The Belgian can only wonder what life at Anfield would have been like had Jurgen Klopp made him the focal point of Liverpool's fast and the furious front three. Instead, the German put his faith in Roberto Firmino and sold Benteke to Crystal Palace during the summer of 2016.
"People will say I'm making excuses, but everyone knows the club was going through a transition when I was there," he tells SPORTbible. "If you compare the team from when I was there to the current team, I think there are only three, four players still in the first 11, most of them are new."
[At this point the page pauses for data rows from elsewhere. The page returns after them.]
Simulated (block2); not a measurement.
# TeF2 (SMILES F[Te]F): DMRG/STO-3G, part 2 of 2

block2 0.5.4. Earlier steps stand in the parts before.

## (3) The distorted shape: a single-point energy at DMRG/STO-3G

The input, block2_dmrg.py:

There are actually seven survivors from the 2015/16 squad, but it's fair to say the playing personnel has had undergone some major reconstruction. One of them, Firmino, who joined in 2015 alongside Benteke, has flourished under the conductor of heavy metal football. Nine games, three goals and four assists into this season and the Brazilian is being hailed as 'world-class' by fans and pundits alike.
Benteke, meanwhile, has toiled under four different managers in three years at Selhurst Park, managing just four goals since the end of the 2016/17 campaign. He last found the net 160 days ago, on April 21st during a 3-2 win at The Emirates. This poor run of form has attracted criticism, ridicule and doubt. "Let me tell you, it's been the hardest time in my career so far," he says. "But I haven't lost my confidence. It's more frustration because the thing that I was doing before - scoring goals - I can still do it."
During our revealing chat at Palace's training ground, the 28-year-old explains the factors behind his barren run and why he believes he needs greater pressure and responsibility to rediscover his goal-scoring touch.
For a striker that has scored four goals in his last 57 appearances for Palace, Benteke does not hold himself like a man short on self-belief. At 6ft 3in, he's an imperious figure, full of sinew and power. He's smiley, polite and articulate in his second language. But even he has a limit to the level of abuse he's willing to take. The trolls have been so callous during this difficult period, the Belgium international turned off the comments on his Instagram channel.
He can't escape the vitriol on Twitter. The platform doesn't allow users to hide replies and the venom has been teeming through the keyboards of angry fans. "You owe palace big time for sticking by you through some quite frankly, disgraceful performances" tweeted one Palace supporter.
"People check the live scores, see that you haven't scored and say, 'oh he's shit', without knowing how you played," he says, imitating the action on his phone. "Sometimes I feel like they (critics) are too hard with me, but in another way, it's because they know I can do better.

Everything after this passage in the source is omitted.